Watches like this make a great argument for why you need to have more than one watch. How could a singular timepiece style match how you feel all the time? Unless that is, you just don’t pay any attention to what you are wearing on your wrist. This Oris Chronoris watch is a perfect example of this fact. If I had one of these watches I would certainly find days when I couldn’t look at it, and other days when all I would want is to wear it. How is that possible?
It is like how art can function – meant to enhance how you feel or want to feel. The colorful look from 1970 is just not for all the time, but sometimes it is just what hits the spot. Sometimes you feel like being retro-nostalgic, other times the idea sounds terrible. The 70’s had a lot of odd watches, maybe not as many as today, but they certainly got weird when it came to shapes and colors. A few things from the era stuck though. Namely large sized cases and bold looks. You really didn’t have a lot of that before. In celebration of this era and Oris’ connection with motor sports is an interesting model, the Chronoris. Released last year, the Chronoris is a unique Oris watch, but one that also feels uniquely satisfying. For me, a lot of their stuff misses my tastes, but a watch like this I can stand behind (when I am in the mood that is).
There are two models of the Chronoris watch. Both are in the same tonneau style case with the integrated lugs, and the retro looking pushers. The polished edging on the case works nicely with the brushed surfaces. Oris also did a nice job with the watch hands that aren’t too thin – sometimes that was an issue in actual 70’s watches. The basic Chronoris model has just a 30 minute chronograph and the time (with date). This is a stripped down version of the Swiss ETA Valjoux 7750 automatic movement. Then you have another version with a Valjoux 7750, but this time it has been added to instead of stripped down. This more elaborate version has a GMT module on the 7750 movement inside of the watch. Interesting design feature where the subsidiary seconds dial is just nakedly placed over some of the concentric circles on the dial. Further, while the dial might feel a bit busy and full of markers – they are actually all useful.

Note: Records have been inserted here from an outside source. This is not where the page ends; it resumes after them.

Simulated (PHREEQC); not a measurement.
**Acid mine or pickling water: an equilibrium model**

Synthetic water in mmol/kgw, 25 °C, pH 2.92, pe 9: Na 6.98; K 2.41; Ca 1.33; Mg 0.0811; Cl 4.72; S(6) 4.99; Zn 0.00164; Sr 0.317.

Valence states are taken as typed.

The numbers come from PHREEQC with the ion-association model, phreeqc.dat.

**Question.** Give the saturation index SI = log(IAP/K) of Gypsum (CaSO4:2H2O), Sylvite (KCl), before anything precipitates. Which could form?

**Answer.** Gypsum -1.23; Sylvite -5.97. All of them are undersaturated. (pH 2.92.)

Other nice details include the round date windows for the black colors date disc, and the large carefully made crowns. You really can’t beat the perforated leather strap with the hint of color on the side for that real 70’s racing feeling. I can’t decide whether I am a bigger fan of the orange or green trim on the watches. Maybe the green? It is certainly more subdued than the orange. An interesting option is the rose gold version of the 42mm wide case, which is otherwise in steel. That takes a reasonably priced cool watch of $3-4k into a territory that I am not sure about. Why does it exist in my opinion? For 70s era enthusiasts who have reached the level of “I don’t buy anything but gold or platinum watches.”